1
votes

I have an elasticsearch search implementation working for a webapp but I am stuck on the last detail. I want to be able to filter certain fields alphabetically. So if I query 'd' it should bring back all that begin with 'd' for that field. At the moment this is what I have:

$elasticaQueryString = new Elastica_Query_QueryString();
$elasticaQueryString->setDefaultField('Name');
$elasticaQueryString->setQuery('d'.'*');

It works for fields that have only one work ie 'Dan'. But if there is more than one word then it returns results for each keyword. ie 'Dan Ryan', 'Ryan Dan'. I have also tried a wildcard and prefix query but they give similar results.

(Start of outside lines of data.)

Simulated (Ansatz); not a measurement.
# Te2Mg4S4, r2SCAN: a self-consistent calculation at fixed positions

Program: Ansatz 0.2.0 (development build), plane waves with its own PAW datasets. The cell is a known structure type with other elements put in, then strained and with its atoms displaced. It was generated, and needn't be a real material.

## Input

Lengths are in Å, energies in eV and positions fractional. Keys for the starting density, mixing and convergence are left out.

Do I need to create a custom analyser or is there some other way around this problem?

1

1 Answers

6
votes

I would tackle this at the mapping level first. A Keyword tokenizer will make your entire field a single token, and then adding a Lowercase filter will lowercase everything...making the field case-insensitive:

"analysis":{
    "analyzer":{
       "analyzer_firstletter":{
          "tokenizer":"keyword",
          "filter":"lowercase"
     }
 }

After inserting some data, this is what the index holds:

$ curl -XGET localhost:9200/test2/tweet/_search -d '{
   "query": {
      "match_all" :{}
    }
  }' | grep title

    "title" : "river dog"
    "title" : "data"
    "title" : "drive"
    "title" : "drunk"
    "title" : "dzone"

Note the entry "river dog", which is what you want to avoid matching. Now, if we use a match_phrase_prefix query, you'll only match those that start with 'd':

 $ curl -XGET localhost:9200/test2/tweet/_search -d '{
    "query": {
       "match_phrase_prefix": {
          "title": {
             "query": "d",
             "max_expansions": 5
          }
        }
      }
    }' | grep title

   "title" : "drive"
   "title" : "drunk"
   "title" : "dzone"
   "title" : "data"

This isn't Elastica specific, but it should be fairly easy to translate over to the appropriate commands. The important part is the keyword + lowercase analyzer, and then using a match_phrase_prefix query.

As a sidenote, wildcards are super slow and best avoided where possible :)